Stuffing

When I was a little girl — about Helen’s age, actually, I had a Madame Alexander Baby Huggums doll.

Baby Huggums

I loved that doll — carried her everywhere, chewed on her hands, slept with her. She started out a pretty fleshy pink, and I turned her brown — to the point that I called her “Brown Baby.” And legend has it that she had a fragrance. I don’t remember that. I just remember loving that doll.

My grandmother Hammond came to visit, and she and my mother hatched a plan to wash Brown Baby. They carefully picked out some of the stitching on her cloth body and pulled out her stuffing, and then they mixed up a batch of a very concentrated Borax solution. They put the Borax solution into an aqua Tupperware cup, and dropped Brown Baby’s deflated little body down into the cup. To keep her head from dropping into the solution, Mom and Grandma criss-crossed some pencils and balanced Brown Baby’s head on the pencils at the lip of the cup.

I remember running inside from playing and seeing my poor Brown Baby in that cup of nasty water, soaking up high and out of my reach. It seemed like it took forever, though I’m sure she was back to her pretty pink color within a day. Mom and Grandma stuffed her with fresh stuffing and carefully sewed her shut again, and returned my precious Brown Baby to me.

Except she wasn’t the same. She didn’t smell right or look right anymore. I was never as attached to her again. And I have that flashbulb memory of the baby in a cup (I remember that she was on a windowsill, but it may have just been the countertop), head braced with a matrix of pencils.

After six weeks of being awakened three and four times a night by a teething and miserable Alice, I feel like Brown Baby. All my stuffing is out, and I’m resting with my head out of a cup, soaking in muck. I have never been this completely exhausted in my life. Moreso than when I was in early pregnancy, since this isn’t just physical exhaustion.

I’ve heard that it gets better in about 18 years.

Until then, just call me Brown Baby, I guess. I just hope I don’t get abandoned by those who used to carry me everywhere (and chew on me?) when I’m done soaking with my stuffing out.

Scrape

Helen scraped her knee pretty well at playschool today. I think they were kind of worried about what my reaction was going to be, because the second I walked in the door Miss Jeannie said, “Show your Mommy your boo-boo!” and explained how it had happened. Apparently, Helen was pretty matter-of-fact about it, even through the tears: “I’m okay,” and “It’ll get better.” Sweet. I didn’t fall all over her or examine it while we were there, either… I don’t think my children need any help being dramatic, so I try not to get too dramatic when reacting to stuff.
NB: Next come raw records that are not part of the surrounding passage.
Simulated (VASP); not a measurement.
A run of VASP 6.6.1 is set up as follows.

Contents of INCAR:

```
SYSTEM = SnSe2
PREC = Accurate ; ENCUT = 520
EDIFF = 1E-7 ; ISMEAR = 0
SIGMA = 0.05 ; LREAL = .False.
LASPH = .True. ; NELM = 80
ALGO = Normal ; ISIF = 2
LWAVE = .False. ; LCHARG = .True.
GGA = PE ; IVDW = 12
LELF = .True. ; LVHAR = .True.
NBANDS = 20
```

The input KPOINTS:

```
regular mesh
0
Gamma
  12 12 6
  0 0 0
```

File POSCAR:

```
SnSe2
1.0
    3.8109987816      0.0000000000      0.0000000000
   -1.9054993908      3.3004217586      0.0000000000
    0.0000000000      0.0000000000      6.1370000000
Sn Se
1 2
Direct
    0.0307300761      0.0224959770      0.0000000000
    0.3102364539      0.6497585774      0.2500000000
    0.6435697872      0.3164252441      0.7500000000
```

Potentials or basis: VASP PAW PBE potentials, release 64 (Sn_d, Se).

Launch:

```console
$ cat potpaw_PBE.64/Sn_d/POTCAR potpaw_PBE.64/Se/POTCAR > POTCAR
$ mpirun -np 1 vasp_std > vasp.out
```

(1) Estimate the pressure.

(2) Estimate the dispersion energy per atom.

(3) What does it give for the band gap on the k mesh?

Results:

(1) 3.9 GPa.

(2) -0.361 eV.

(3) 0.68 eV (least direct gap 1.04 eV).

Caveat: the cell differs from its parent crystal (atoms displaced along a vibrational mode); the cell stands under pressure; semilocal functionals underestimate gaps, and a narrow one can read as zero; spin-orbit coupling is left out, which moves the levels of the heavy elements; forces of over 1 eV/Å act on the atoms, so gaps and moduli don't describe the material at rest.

She’s got a scrape on the entire top of her right kneecap, and then a gash about 3/4-inch long underneath that. They had a big bandaid on top of it with three metallic stars. The inside of her left knee has some little scrapes, but nothing too significant. When we got home, I took off the original bandaid and put two Dora the Explorer bandaids on it.

Helen wanted FIVE bandaids. So I got her a Blue’s Clues bandaid to play with. No, Mommy, FIVE.

As this is the first real cut she’s ever had, she now has five bandaids adorning her right knee. I placed 2 of them, she placed the other three. And she is PROUD of those bandaids. As I was herding her upstairs for her nap, she kept saying, “Don’t COVER my BANDAIDS, Mommy!”

I have a feeling that long pants will not be allowed as long as there’s a scab to show off. She had a cat scratch once that she milked for three weeks, until she couldn’t remember which arm it had been on. But grandparents are suckers for these sorts of things, and she’d get fresh bandaids at every visit.

Just like her mommy, Helen loves all things adhesive.

La-Z-Girls

Last night I slept on Jerry’s leather recliner downstairs, with a Boppy pillow wrapped around my midsection and Alice on my lap. The poor kid is obviously in a lot of pain with at least two teeth preparing to cut, and she’s having trouble with it. She woke up last night at 8:30, 9:30, and 10:30, and it became obvious to us that this was going to be a horrible night for everyone if we didn’t come up with another solution. Since sleeping up on my side (to share space with Alice and make it easier for her to nurse while I sleep) has been putting my arms to sleep and thus causing my arms to ache all day, I decided that the recliner was the best option, temporarily.

So Jerry and I set up a little nest for me and Alice, and we were asleep almost immediately. She’d nurse for a while, and then I’d hold her close and snuggle with her until she wanted to nurse again. Unlike Helen, who went on a nursing strike when she was about to cut teeth, Alice finds it comforting. So I just let her. And I’d hold her close and snuggle with her, turn her around so she was facing outwards, etc.

Everyone slept better. I’m still probably the most sleep-deprived of the four of us, but last night was a VAST improvement. My mother thought this approach was a little nutso of me (especially the marathon nursing aspect of it), but then she spent some time with Alice over lunch and realized why I did it. Alice is M.I.S.E.R.A.B.L.E. …..and for such a usually-happy baby, it’s quite a switch. So yeah, one makes accommodations for the comfort of their child.

I can definitely feel a corner of a tooth that I believe has come up through the gum, though Alice won’t let me look at it to be certain. She’s now sleeping on her face in the Pack&Play while Helen refuses to nap upstairs. I have about 30 minutes before Jerry’s mom gets here to keep the girls while I tutor this afternoon, so I might take a quick catnap.

The recliner will probably be my Nightspot for the next few days until her teeth have cut through and she stops being quite so fussy. Poor kid.

Binge

Last night I scrapped 9 pages in Alice’s baby book. I hate doing baby books — they’re nice when they’re DONE, but they’re a pain to DO. Things aren’t chronological (which drives me crazy), and you have to collect information and compile it onto one page. Too much research involved — it feels like homework. I’d much rather just slap pages together and call it DONE, but the Baby Book is constantly out of date with every trip to the doctor, every milestone reached, etc.

That said, I’m downstairs with Helen right now and Alice is asleep on her daddy’s chest upstairs. I’m trying to figure out if I can sneak up to the dining room and do a couple more pages in Alice’s book without any “help” from Helen. I doubt it. She’s been itching to “cut out letters” with my die cutting machine. She had a lot of fun stacking up paper scraps yesterday.

Uh-oh… There’s unrest upstairs. I hear Jerry and Alice descending with the dogs. And there goes my quiet morning. Hmph.